About the PostgreSQL gateway
Use the PostgreSQL gateway to ingest data into Cognite Data Fusion (CDF) from popular ETL tools, such as Azure Data Factory. This service provides a PostgreSQL interface to CDF and the CDF resource types appear as tables in the PostgreSQL database. You can ingest data directly into CDF resources, like assets, events, and datapoints and to CDF RAW.

- Microsoft's Azure Data Factory is the officially supported ETL tool. Alternative tools may be used, but without support from Cognite.
- The PostgreSQL gateway is primarily intended for ingestion, and there are limitations for querying and analysis.
When to use the PostgreSQL gateway
Consider using the PostgreSQL gateway if:
- You're integrating a new data source that can be accessed through Azure Data Factory (ADF) or other ETL tool that supports writing to PostgreSQL. The PostgreSQL gateway can be used as a sink in ADF.
- You have previously built an extractor that can push data to PostgreSQL, but not to CDF.

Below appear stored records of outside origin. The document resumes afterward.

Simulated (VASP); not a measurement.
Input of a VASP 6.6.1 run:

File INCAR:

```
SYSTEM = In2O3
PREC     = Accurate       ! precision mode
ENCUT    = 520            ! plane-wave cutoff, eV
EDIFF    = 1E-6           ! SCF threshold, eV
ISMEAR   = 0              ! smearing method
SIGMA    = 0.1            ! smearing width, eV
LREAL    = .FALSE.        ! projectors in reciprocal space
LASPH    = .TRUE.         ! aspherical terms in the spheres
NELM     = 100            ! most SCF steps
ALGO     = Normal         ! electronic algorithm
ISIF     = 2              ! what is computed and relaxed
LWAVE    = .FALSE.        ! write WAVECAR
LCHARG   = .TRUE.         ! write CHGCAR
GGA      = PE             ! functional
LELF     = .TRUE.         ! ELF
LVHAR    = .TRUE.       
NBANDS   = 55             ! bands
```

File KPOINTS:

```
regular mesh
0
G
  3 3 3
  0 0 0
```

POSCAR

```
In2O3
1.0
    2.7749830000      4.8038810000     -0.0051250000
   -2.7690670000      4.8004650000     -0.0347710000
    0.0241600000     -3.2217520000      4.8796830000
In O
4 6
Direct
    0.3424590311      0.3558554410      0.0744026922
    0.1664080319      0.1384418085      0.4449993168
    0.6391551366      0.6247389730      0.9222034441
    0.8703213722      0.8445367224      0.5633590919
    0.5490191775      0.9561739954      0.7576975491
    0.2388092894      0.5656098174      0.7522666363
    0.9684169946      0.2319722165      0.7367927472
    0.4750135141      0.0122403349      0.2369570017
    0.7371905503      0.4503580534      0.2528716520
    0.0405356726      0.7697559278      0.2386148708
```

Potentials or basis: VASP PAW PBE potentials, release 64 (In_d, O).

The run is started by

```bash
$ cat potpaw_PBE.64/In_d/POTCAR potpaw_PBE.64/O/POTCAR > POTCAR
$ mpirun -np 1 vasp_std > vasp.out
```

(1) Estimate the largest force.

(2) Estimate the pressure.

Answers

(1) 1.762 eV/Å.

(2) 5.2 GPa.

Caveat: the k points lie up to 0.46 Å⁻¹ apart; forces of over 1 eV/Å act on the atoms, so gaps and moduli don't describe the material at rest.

Consider other solutions if:
- You need very high performance, especially for ingestion of RAW rows or time series datapoints, in the order of tens of thousands rows/points per second (10-50k/s as a ballpark figure).
To experiment with the PostgreSQL gateway, use a basic interface to run queries, for example, the psql
command line tool. Connect to the PostgreSQL gateway using the credentials returned from the create users endpoint:
psql -h [host] -U [user] -d [user]
The name of the database you connect to is identical to the username. When prompted for a password, see the create users
response message.
How the PostgreSQL gateway works
The PostgreSQL gateway is a foreign data wrapper, which is a PostgreSQL extension where you create foreign tables. These are constructs that look like normal PostgreSQL tables, but instead are thin references to external data. When you query a foreign table in the PostgreSQL gateway, your query is translated into one or more HTTP requests to the Cognite API.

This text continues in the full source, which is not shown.